By Jonathon Van Maren
One of the most consistently amusing things about Michael Coren is the fact that he exchanged Catholicism for the title of reverend, scurried across the theological divide to the feticide enthusiasts, and now pretends to be stunned by while also having a deep understanding of the views of those he once grifted. The news that pro-life MPP Sam Oosterhoff, who you may remember from previous media temper tantrums over his appearance at the Toronto March for Life and his existence as a socially conservative politician more generally, is scheduled to speak at a conference hosted by the National Campus Life Network, has got Coren all hot under the collar once again. A different collar, true, but same shtick.
“Comparing abortion to the Holocaust is common in anti-abortion circles; in so doing, it implies that those who support reproductive rights are Nazis,” he tweeted, apparently unaware of a wealth of pro-life material that explains why this is not the case. “Sam Oosterhoff should be ashamed and [Doug Ford] must act!” He followed that up by explaining that this was “Holocaust minimizing,” which is a form of Holocaust denial, and then put down his smartphone, panting heavily. Coren was referring to this story, published by Global News:
Niagara MPP Sam Oosterhoff‘s judgment is being questioned yet again after affiliating himself with a group that has compared abortion to the Holocaust. Oosterhoff, who serves as Education Minister Stephen Lecce’s parliamentary assistant, is scheduled to speak at an event titled “Gen Z: Challenging Abortion in Politics” on Wednesday.
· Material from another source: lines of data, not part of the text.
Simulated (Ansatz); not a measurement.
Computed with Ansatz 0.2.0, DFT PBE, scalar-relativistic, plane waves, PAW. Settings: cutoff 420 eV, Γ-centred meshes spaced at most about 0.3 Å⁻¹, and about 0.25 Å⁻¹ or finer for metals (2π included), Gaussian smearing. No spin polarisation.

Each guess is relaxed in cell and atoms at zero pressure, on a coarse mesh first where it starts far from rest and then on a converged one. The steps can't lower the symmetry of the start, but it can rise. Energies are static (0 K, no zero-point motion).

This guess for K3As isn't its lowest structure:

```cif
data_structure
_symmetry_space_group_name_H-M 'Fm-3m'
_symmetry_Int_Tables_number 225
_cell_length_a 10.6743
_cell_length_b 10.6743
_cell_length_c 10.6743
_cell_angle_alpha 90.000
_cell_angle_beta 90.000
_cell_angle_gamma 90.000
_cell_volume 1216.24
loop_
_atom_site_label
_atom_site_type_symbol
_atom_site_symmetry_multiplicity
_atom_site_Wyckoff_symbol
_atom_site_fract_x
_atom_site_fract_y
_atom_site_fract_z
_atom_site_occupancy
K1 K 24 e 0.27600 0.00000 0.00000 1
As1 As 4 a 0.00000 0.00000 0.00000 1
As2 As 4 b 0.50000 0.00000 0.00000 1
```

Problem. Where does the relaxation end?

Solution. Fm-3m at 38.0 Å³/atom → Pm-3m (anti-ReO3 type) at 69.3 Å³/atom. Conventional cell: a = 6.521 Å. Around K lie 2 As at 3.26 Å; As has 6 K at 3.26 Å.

The event is being organized by student-led university groups including University of Ottawa Students for Life, Carleton Life Network and University of Waterloo Students for Life and is being held in collaboration with the National Campus Life Network, which is an anti-abortion youth group.
“MPP Sam Oosterhoff will be speaking about being a young pro-lifer in politics,” organizers say on Facebook. “Oosterhoff is a member of the Progressive Conservative Party of Ontario and was first elected at the age of 19 in a November 2016 byelection, and is the YOUNGEST Ontario MPP to ever be elected…and he’s a pro-life badass.”
When asked about his involvement with the event, Oosterhoff, through his office, wrote: “I don’t think anyone is surprised to know that I am pro-life. I have always been very clear where I stand when it comes to protecting the right to life.”
When Canadian media commentators assert that someone’s “judgement is being questioned,” they mean that it is being questioned by them, in the column you are currently reading. It’s a handy way of creating a story where none exists. The author of this piece, Travis Dhanraj, can’t really write a lede that reads “pro-life MPP attends yet another pro-life event, a regular practice of his since running as a pro-life candidate and winning his election,” and so instead Dhanraj questions Oosterhoff’s judgement, and then solemnly writes that “Oosterhoff’s judgement is being questioned.” This is a prompt for others to follow suit, as Coren predictably did.
This is also part of the Canadian media’s refusal to admit that there are many Canadians who oppose abortion (and a majority who dislike the current status quo), particularly in immigrant communities. The airtight bubble inhabited by Canada’s commentary class is such that they are hornswoggled whenever they discover that they inhabit a country where not everyone thinks like them—how can this be, when everyone they read and speak with does? Clearly such persons are religious extremists—best get Rev. Coren out to explain all of this in a British accent. Diversity of thought is only our strength when everyone has the same ones.
There has been one pleasant exception. Matt Gurney of the National Post tweeted this:
I sometimes wonder if many pro-choicers (I am myself generally pro-choice) realize why people actually oppose abortion. I don’t oppose it in most circumstances. But I really, really don’t find it that strange that others would and do. Like, if you genuinely believe that babies are being murdered, lots of them, on a steady basis, year after year, what WOULD you compare that to? I think a weird side effect of these moral issues being fought out mainly through political processes is that we sometimes forget that they’re still moral issues, and can’t be categorized neatly alongside other policy or partisan disagreements. You don’t have to buy all the pro-life logic to believe that they’re sincere that they oppose abortion because they consider it the killing of babies.
Gurney is doing something rare here: He’s asking, out loud, why those he disagrees with might think the way that they do. This is the sort of thing good journalists were once known for. These days, they’re just the enforcers of an inch-wide range of debate that a handful of progressives believe is acceptable in the public sphere, while millions of Canadians hold different views. It isn’t news that a pro-life MPP is speaking at a conference to pro-life Canadian students. It is news that he refuses to back down when he’s attacked for it. And it is because Oosterhoff refuses to play the game and offer the groveling disavowal and apology that the media has become accustomed to that he consistently elicits such ire from the commentariat and their political progressive allies.